Honestly, I think it was a level of readiness. In the past, I sent my work out before it was ready. I didn't know that at the time--experience teaches us so much--but the work I sent out previously just wasn't ready.
Why did you decide to get a literary agent?
I always knew that I wanted to make writing a career--to do that, I also knew I needed an agent. I'm not a business person. I'm 100% willing to find a business person--an agent--to handle that side of my career. Besides, if I didn't have an agent, my chances at publication would be slashed.
What resources did you use to find literary agents?
I used QueryTracker.net to keep track of my queries and agents I was interested in, and that was my base for all research. It has great tools, and it is much more user-friendly than other websites I've used.
I also subscribed to every writing and publishing blog I could get my hands on. I organized it through my feed reader, and while writing, whenever I got to a blog that mentioned anything relevant--specific books an agent worked on, details about what she was interested in, etc.--I starred it. I did this the entire year while writing my book. When I was ready to query, I just opened my starred folder, and started my work there. Also, I did find that most of my starred feeds, and typically the most helpful articles, came from Casey McCormick's blog, Literary Rambles. She does regular "Agent Spotlight" posts that are some of the most comprehensive, best organized posts on the web.
How many agents did you query?
For my whole writing career? Close to 100. For this specific project? Close to 30.
How long did it take to hear back from them?
It varied. I still haven't heard back from one agent who ecstatically asked for a partial. Some rejections happened within minutes.
What were their responses like?
Again, it varied. But (and I can only say this because Query Tracker kept track of it for me) I did receive about a half-and-half positive/negative response. So, about half rejected right away, about half asked to see something more of my writing.
Can you outline the major steps a writer should take in finding a literary agent?
1. Write a fantastic book
2. Get a fantastic critique group
3. Get fantastic beta readers (I actually used alpha, beta, and gamma readers)
4. Revise--but don't revise blindly. Do what makes your story better, but what still keeps your story your own. I once killed a manuscript by changing too much for everyone else.
Then, base what you do next on your response. Are you just getting rejections? Then figure out what's wrong--your query, or your manuscript. Revise again. If you're still getting rejection, revise again. Or just write something new. And then repeat the process.
Agents read hundreds of query letters, and reject most of them. What do you think made your submission stand out from the rest?

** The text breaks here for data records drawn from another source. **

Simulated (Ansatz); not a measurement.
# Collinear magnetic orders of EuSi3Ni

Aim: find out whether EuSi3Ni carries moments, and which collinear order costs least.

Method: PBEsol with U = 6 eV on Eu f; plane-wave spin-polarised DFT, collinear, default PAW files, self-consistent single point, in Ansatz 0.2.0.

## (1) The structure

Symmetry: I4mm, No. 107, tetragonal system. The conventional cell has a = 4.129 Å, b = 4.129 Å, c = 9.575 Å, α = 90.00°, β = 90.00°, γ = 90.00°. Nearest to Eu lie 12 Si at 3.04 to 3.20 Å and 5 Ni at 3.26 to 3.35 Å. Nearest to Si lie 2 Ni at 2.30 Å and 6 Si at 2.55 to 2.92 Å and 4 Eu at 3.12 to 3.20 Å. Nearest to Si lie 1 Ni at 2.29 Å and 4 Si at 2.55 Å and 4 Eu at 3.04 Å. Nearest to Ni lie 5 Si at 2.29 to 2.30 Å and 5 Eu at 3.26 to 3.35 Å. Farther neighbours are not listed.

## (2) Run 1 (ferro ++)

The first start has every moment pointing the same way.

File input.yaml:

Luck? Also, the fact that my manuscript was pretty polished. I gathered that one of the number one reasons many authors are rejected is because they query too soon.
How does a writer know when he or she is ready to seek representation?
I knew when every reader I got (and these were fellow writers, not my mom or my husband) told me that my work was ready. I was skeptical even then. But I also knew when every comment that the readers made on suggestions of things to change were things that I knew I didn't want to change, either because it changed the story or it changed my style. When the readers could make no suggestions I was willing to do, I knew it was ready--because I knew at that point I'd either be able to attract an agent as it was, or that book wasn't meant to be published.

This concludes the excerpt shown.